Massachusetts is an equitable division state. This means that all property, whenever and however acquired, may be subject to division as well as utilized for support in a divorce case. If you are an owner or a shareholder in a closely held business and are facing divorce, you need to be braced for the discovery that will soon be headed your way.
The documents which are considered basic and minimal in order to value both the business and determine the owner’s true income with perks, are often some of the most private documents of the business. At least five years of tax returns, audited or unaudited financial statements, buy/sell agreements, offers to sell or buy the business, inventories, insurance policies, customer lists, patents, the list goes on and on. It is a good idea to have either in-house counsel (if you have them), or hire outside counsel, perhaps referred to you by your divorce attorney, so that the proper protections for the business during the litigation can be put in place. At the very least, a confidentiality agreement should be signed and approved by the court before the documents are produced.
Most valuation experts and forensic accountants will want to visit the premises of the business. This can be, understandably, disruptive and intrusive. You want to be sure the terms of the access are set in writing through all of the attorneys before the actual visit occurs.

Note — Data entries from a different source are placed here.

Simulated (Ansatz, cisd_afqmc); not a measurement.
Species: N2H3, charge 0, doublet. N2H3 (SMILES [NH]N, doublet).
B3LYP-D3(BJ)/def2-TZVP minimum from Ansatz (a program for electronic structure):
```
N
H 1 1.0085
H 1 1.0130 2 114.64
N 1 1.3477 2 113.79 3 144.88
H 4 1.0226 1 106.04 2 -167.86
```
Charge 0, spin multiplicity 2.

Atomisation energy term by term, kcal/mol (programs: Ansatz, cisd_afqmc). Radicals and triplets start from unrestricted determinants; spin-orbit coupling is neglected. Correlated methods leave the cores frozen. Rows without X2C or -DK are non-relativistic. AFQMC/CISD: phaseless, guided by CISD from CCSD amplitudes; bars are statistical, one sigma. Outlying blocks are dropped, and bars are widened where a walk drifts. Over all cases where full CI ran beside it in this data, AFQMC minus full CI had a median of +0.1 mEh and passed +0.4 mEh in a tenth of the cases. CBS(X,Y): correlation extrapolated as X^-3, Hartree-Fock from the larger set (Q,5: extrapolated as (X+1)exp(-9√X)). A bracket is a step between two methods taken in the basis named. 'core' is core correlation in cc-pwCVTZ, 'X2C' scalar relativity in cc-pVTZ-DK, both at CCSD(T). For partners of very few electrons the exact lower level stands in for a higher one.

If a forensic accountant is being used in addition to a valuation expert, then it is probable that your spouse believes that some sort of fraud, up to and including tax fraud, has occurred. If tax fraud is indeed a question, you need to also consult a tax attorney BEFORE the discovery occurs and preferably before you have filed financial statements in the court process.
All of this is intrusive and it can indeed be demoralizing, but it is necessary and is one of the areas where cooperating swiftly and cleanly saves you untold trouble and expense in the end.